For example a video game consists of millions of possibilities/results in movement based on environment - it's not approached as a collection of thousands of if/then/else statements.

In fact the movement of cows seems very much like video game coding, it needs a "cow engine".



It's a great question. It expresses a problem from the worldview of a coder with a particular, very common skillset. Which is something that other coders with the same problem and the same skillset will find in their searches. As long as the answers are good, it's a perfect use of the system.


I think it was a really good question. It showed that he had the intuitive instinct that there had to be a better way. He just didn't know how to ask for a "cow engine" by name.


I am not so certain. Note their question is not if there is another way - they are asking how to manage all the statements they are planning to write.
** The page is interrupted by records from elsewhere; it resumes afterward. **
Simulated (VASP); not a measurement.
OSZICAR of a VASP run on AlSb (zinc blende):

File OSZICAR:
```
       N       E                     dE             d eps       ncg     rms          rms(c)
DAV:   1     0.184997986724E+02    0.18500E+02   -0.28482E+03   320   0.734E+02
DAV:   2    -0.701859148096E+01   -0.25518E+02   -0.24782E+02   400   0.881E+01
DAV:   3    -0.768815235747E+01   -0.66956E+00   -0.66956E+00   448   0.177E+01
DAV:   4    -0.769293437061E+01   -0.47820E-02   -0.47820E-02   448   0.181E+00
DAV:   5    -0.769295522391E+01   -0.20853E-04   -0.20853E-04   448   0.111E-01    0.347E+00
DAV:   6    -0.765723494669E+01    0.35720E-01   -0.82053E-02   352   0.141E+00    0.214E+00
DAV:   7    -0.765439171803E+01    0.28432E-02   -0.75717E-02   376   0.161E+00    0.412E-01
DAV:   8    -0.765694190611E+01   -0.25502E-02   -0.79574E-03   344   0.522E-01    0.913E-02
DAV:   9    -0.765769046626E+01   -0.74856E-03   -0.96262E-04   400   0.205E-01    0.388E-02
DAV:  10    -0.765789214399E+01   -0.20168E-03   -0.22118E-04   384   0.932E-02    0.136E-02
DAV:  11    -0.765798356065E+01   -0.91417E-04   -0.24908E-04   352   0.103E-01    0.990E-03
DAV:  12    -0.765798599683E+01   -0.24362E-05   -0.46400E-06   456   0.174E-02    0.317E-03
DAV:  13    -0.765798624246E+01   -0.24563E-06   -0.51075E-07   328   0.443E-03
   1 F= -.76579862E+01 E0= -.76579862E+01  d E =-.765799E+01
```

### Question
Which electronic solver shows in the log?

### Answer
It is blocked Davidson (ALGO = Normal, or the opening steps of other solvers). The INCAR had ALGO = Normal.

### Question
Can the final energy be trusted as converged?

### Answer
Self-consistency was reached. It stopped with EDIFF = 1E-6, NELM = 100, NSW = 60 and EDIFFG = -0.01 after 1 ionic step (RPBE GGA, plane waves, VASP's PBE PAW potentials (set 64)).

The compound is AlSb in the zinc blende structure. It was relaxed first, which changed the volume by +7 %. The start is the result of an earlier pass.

Imagine being given a problem such as "add any two given integers but do not use math operators".

A person without anything but if/then/else knowledge would proceed to try to write

   if (a==1 && b==2) c==3  
and repeat it for every variation until they gave up.

Someone with more core experience and coding instinct would immediately recognize there must be away to set patterns for 0-9 and then analyze each decimal place, apply a matrix, or a number of other approaches.


Certain business logic can not be generalized as neatly as arithmetic. I work in health care. It is a real problem.


i don't see why people downvoted you.

I write AI perception systems for "realtime simulations", and you are exactly correct.

while on the surface it may seem like "if/else" will give you the solution you need, the sheer number of permutations will make it infeasable.

That said, there are "known solutions" and some novel solutions to this problem too. Perhaps if/else is really what this person needs, but there are other potentially better solutions documented.


Last I checked (been a couple years now) Hierarchical Finite State Machines and Behaviour Trees were big for that sort of thing.


Totally agreed -- that's the first thing I thought while reading the question. OOP made this kind of problem easy to tackle long ago.


I really don't see how OOP is going to make it much easier to tackle this kind of problem, care to elaborate how?



How do video games solve it?

Do you have any material one can read to learn more about this?


Often through physics engines. You express a bunch of constraints then let a physics engine solve them on each time step (and sometimes across multiple time steps).

Custom (non-physics) solutions involve declarative sets of constraints being solved by some sort of engine; such solutions often start to resemble physics engines even if the physical rules even if the constraints are not exactly physical.

Learning how to use a physics engine, first, then how those physics engines work, is a good start to understanding these kinds of problems.

Edit: I'm really surprised the stackexchange answers don't mention this.


What would be a good place to start learning about what you're describing here?


I would start with Erin Catto's Box2D.

http://box2d.org/

There are C#, Flash, Java versions if you aren't into C++. Lots of documentation on the web, but the getting started guide is good enough.


Using a physics engine to express an AI problem? That's an interesting solution, but that's certainly the first time I've heard of one being used like this?


But you know, the problem as stated was how a bunch of influences affect...cows. So think of them as a bunch of mechanical cows instead, and the influences are modeled through springs and collisions, things like that.

AI is often cast as constraint solving, and a physics engine is basically a constraint solver. Of course, for real the AI engine runs next to the physics engine. Ah! I should have mentioned Rodney Brooks' work:

http://en.wikipedia.org/wiki/Subsumption_architecture

where you model intelligence as a bunch of simple prioritized reflex-like behaviors. Now, on each step, you have each "entity" execute their reflexes according to the current environment, where some reflexes act to disable others. The reflexes are incredibly simple, you probably couldn't even express A* path finding, but you could have the act as ants following a diffusely scented trail. Also see his paper "Elephant's Don't Play Chess."


If I was given the task to integrate cow herds in a computer game, my first instinct would be BOIDS/flocking, adding in weights for wind velocity and sun. It's fast and lends itself to predictable behaviour which is beneficial to the player.

It may not necessarily be realistic but then most players won't be familiar with cow movements.


I think it's a good question if only for the quality of answer it gained for the rest of us. But it's certainly not what I would expect from a very experienced developer.